Enoch Feng stated that 2026 marks the start of the 15th Five-Year Plan period, which explicitly positions Hong Kong to leverage its international financial center status and “one country, two systems” advantages to support national financial reform and high-level opening. Amid global changes and complex geopolitical environments, financial institutions face multiple risk shocks affecting business models and operations. Regulatory challenges mainly involve four areas: (1) Maintaining financial stability as the foundation for innovation and development. (2) Time lags between regulation and risk evolution; as an international financial center, Hong Kong must balance regulatory consistency with developmental differences. (3) Financial institutions’ risk management and governance, especially regarding FinTech application, responsible AI use, and climate change impact on asset quality. (4) Data quality, ensuring reliability when relying on third-party data. Specific measures include: policy incentives—Hong Kong’s foreign reserves remain above 1.6 times the monetary base, securing financial stability; regulatory sandboxes—providing controlled environments for FinTech innovation, helping both the industry deepen technical understanding and regulators enhance capabilities; active participation in international organizations—making Hong Kong’s voice heard in policy and standard setting. Serving the real economy, building financial power, robust international financial centers, strong financial institutions, talented finance professionals, and effective financial regulation requires multi-level efforts. Hong Kong, as a national international financial center, can seize opportunities by using its stable and reliable financial platform to “bring in” and “go global.”
Panel Discussion
On technology’s impact on commercial banks and traditional regulation, Andrew Sheng noted that financial institutions’ viability and regulatory risks cannot be assessed in linear, siloed ways. Banks are becoming universal. Mastering data and information is key for internal risk management, external supervision, and analyzing opportunities and problems. Regarding implementing China’s financial ecosystem regulation, Sheng suggested that banks use smart models to analyze system operations and conduct stress tests. Establishing a large model within China’s financial regulatory system could provide a good risk identification and supervision tool for the global financial system.

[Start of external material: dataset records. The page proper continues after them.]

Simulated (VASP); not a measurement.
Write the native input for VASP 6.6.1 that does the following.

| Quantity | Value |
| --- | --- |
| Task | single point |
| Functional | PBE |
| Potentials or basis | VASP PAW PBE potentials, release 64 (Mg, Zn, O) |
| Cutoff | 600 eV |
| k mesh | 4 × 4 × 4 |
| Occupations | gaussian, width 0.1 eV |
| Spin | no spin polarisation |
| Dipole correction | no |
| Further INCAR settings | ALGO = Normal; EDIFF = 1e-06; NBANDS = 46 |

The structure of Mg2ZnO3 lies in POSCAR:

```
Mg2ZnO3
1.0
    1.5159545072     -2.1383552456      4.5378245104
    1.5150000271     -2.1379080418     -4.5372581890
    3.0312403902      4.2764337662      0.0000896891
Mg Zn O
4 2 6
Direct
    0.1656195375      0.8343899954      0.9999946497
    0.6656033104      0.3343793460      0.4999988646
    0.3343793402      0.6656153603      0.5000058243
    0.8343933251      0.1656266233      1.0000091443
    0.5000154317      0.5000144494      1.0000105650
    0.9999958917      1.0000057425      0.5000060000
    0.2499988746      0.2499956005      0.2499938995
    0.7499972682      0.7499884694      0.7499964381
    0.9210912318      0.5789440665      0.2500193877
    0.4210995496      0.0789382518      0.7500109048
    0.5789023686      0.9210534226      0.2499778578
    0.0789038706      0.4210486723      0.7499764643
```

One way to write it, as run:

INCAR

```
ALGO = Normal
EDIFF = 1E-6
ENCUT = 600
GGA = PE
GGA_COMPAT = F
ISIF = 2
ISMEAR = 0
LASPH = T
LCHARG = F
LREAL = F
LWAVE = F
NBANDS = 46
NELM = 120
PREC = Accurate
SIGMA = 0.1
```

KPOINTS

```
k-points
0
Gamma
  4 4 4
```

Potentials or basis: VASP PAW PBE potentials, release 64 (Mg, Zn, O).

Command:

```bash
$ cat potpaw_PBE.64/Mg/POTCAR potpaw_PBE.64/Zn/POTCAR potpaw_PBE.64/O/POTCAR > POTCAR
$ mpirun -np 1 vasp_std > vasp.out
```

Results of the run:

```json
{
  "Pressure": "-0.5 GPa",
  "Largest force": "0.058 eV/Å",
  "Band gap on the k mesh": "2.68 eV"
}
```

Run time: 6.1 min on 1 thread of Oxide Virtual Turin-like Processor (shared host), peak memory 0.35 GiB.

On China’s institutional advantages and broad application scenarios for green development, and pathways to high-quality green finance, Wang Xian stated that the core of the Equator Principles is converting external constraints from governments or multilateral organizations into internal motivation for financial institutions and enterprises, better leveraging market mechanisms. Ultimately, market forces must drive high-quality green finance development to ensure the healthy, sustainable growth of green finance and green industries. Future efforts need rule improvement, information disclosure, and carbon pricing mechanism construction to strengthen market participants’ motivation for green finance, enabling financial institutions to influence their own decisions and transmit them to corporate green investment and low-carbon transition decisions.
On defining the boundaries of “core decision-making authority,” Lv Zhongtao noted that this requires balance, focusing on classification, accountability and attribution anchoring, and maintaining human capabilities. On preserving “moderate trial and error space for agents” while maintaining risk bottom line, he indicated that regulatory sandboxes are an important mechanism. Control interfaces for AI systems must be retained. Regulatory rule lag is objective, so corporate compliance and risk management responsibilities must be implemented. Sandboxes need improved efficiency, clear boundaries, and regulatory coordination to avoid gray areas and loopholes.
On Hong Kong’s practices in regulating and promoting FinTech, and how its green finance and FinTech measures can better serve national green development and SDGs, Enoch Feng introduced Hong Kong’s regulatory philosophy: maintaining financial stability while steadily advancing innovation and deepening FinTech. He presented the HKMA’s “FinTech 2030” blueprint, focusing on four areas summarized as “DART”: Data, AI, Resilience, and Tokenization. The fundamental regulatory principle is “same activity, same risk, same regulation,” refined through DART. On green finance, opportunities arise from geographic shifts in global green transition finance, alongside short-term climate risks. Key regulatory measures include developing a common classification content and actively participating in green finance disclosure standard setting. He also shared Hong Kong’s green tokenized bond issuances aimed at catalyzing related markets.
At the forum’s conclusion, former PBoC Governor Zhou Xiaochuan and other attendees exchanged views with panelists on AI’s impact on the banking industry.
Responding to audience questions, Lv Zhongtao added that current job-driven approaches stem from banks’ actual operational needs. US startup models, with small tech teams, incubate new scenarios and simulate new processes with room for error. Large existing banks under strong supervision must undergo a gradual AI adoption process. Currently, AI tools are embedded in jobs, but business models have not been reconstructed using AI. Technologically, banks will evolve from current process-driven banks to AI-native bank business models. Traditional bank structures (front, middle, back office) are based on heterogeneous segregation. In the future large-model era, heterogeneity may manifest as real-time model-supervised models or heterogeneous model-supervised models, rather than current job transfers. Regarding individual capabilities and job boundaries, future model training can expand capability boundaries, integrating multi-job competencies to reconstruct business processes.